Feature Expressions¶
A feature expression specifies how to extract a feature. At run time, if the feature is needed, the expression is applied and the result is the feature. The feature can be any of the types
Type |
Description |
---|---|
String |
Text. |
NULL |
The null value, no value. |
Integer |
A signed integral value. |
Boolean |
A value that is |
IP Address |
An IP address. |
Duration |
A time span. |
Tuple |
A list of features. |
Expressions vary from simple to very complex, but ultimately produce a feature of one of these types.
Basic Expressions¶
Basic feature expressions are very similar to Python format strings which contains a mixture of literal strings and extractors. Extractors are referenced by what Python calls a "replacement field" which are set off by braces. The underlying format structure is
**{** [ *name* ] [ **:** [ *format* ] [ **:** *extension* ] ] **}**
name
specifies the extractor, format
makes it possible to control the output of the
extractor (such as width), and extension
is used to pass extra data to the extractor.
In general the result of a quoted string is a string feature. All extractors can generate text output and so can be used in a feature expression.. As a special case, if the format expression consists of a single extractor and no literal text then the result type is the result type of the extractor.
A feature expression can be preceded by the YAML type tag !literal
in which case the string is
treated as a literal string, no extractors are invoked. Doubling braces will escape the braces and
yield a single one, the same way as for Python.
And finally, as unquoted string is parsed differently. It is checked if it can be parsed as one of a particular set of literals and if so is treated as such.
The string "NULL", which yields the no value feature.
integer
boolean
IP address
If none of these, it is treated as an extractor, e.g. as if it had been enclosed by "{}"
. This
is by far the most common case and so it is useful and clearer to skip the quotes and braces.
A feature expression can include modifiers. These modify or transform an extracted feature. The base expression is used to extract a feature, then the modifiers are applied to the feature sequentially to yield the feature. TxnBox uses a data flow style where most feature manipulations are expected to be done by modifiers on expressions.
Some examples -
"Delain concert"
The literal string "Delain concert".
"Forwarded for {inbound-addr-remote} to {ua-req-host}"
This extracts a string that could be "Forwarded for 192.23.34.99 to apache.org". It invokes the
extractors inbound-addr-remote
and ua-req-host
which extract the client IP address and
the host for the client request respectively.

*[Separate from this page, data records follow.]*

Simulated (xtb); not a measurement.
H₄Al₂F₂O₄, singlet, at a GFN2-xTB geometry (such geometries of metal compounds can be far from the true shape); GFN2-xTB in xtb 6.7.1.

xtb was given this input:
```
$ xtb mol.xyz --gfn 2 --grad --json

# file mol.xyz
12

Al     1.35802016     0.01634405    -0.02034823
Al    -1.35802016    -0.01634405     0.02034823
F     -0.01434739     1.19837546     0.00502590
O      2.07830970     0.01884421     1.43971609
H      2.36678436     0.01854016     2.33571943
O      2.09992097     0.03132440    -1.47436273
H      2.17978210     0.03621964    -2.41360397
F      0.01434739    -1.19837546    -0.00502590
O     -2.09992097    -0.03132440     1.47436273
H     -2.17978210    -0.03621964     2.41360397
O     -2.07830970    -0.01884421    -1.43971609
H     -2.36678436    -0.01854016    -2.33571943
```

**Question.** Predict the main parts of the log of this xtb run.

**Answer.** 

!literal "Forwarded for {inbound-addr-remote} to {ua-req-host}"
The literal string "Forwarded for {inbound-addr-remote} to {ua-req-host}".
"Forwarded for {{inbound-addr-remote}} to {{ua-req-host}}"
The literal string "Forwarded for {inbound-addr-remote} to {ua-req-host}".
56
The integer constant 56.
NULL
The null feature.
"NULL"
The literal string "NULL".
inbound-addr-remote
The extractor inbound-addr-remote
which extracts an IP address feature with the value of the
client source address. This extracts a feature of type IP_Address
. This identical to
"{inbound-addr-remote}"
Formatting¶
The second part of an extractor supports controlling the format of the output. This is not generally
required but in some cases it is quite useful. A good example is the extractor
is-internal
. This returns a true or false value, which is in the C style mapped to 1
and 0. However, it can be changed to "true" and "false" by specifying the output as a string.
proxy-req-field<Carp-Internal>: is-internal:s
Formatting is most commonly useful when setting values, such as field values. The extracted strings can be justified, limited in width, and in particular IP addresses can be formatted in a variety of ways.
Scoped Extractors¶
There are sets of extractors that extract data from a scope. A scope becomes active at a specific point in a configuration and remains active for all nested configuration unless overridden by a scope of the same type. Multiple scopes of the same type nest in the standard scope semantics, where when a scope becomes inactive the most recently active scope becomes active again. Any scope extractors extract data from the most recent / innermost scope.
Regular Expression Scope¶
If a regular expression comparison is successful matched, or explicitly applied, this creates a
scope where the capture groups are accessible via index extractors.These are numbered in the
standard way, with 0
meaning the entire matched string, 1
the first capture group, 2
the
second capture group, and so on. It is an error to use an index that is larger than the available
capture groups, or outside an active scope. For example if a header named "mail-check" should be set
if the host contains the domain "mail", it could be done as
with: ua-req-host
select:
- rxp: "^(?:(.*?)[.])?mail(?:[.](.*?))?$"
do:
- proxy-req-field<mail-check>: "You've got mail from {2}!"
This is a case where a feature string must be used instead of an unquoted extractor. That is
proxy-req-field<mail-check>: 2
sets the field to the integer value 2, which fails. Similarly
proxy-req-field<mail-check>: "2"
sets the field to the string "2". The correct usage is
proxy-req-field<mail-check>: "{2}"
sets the field to the second capture group.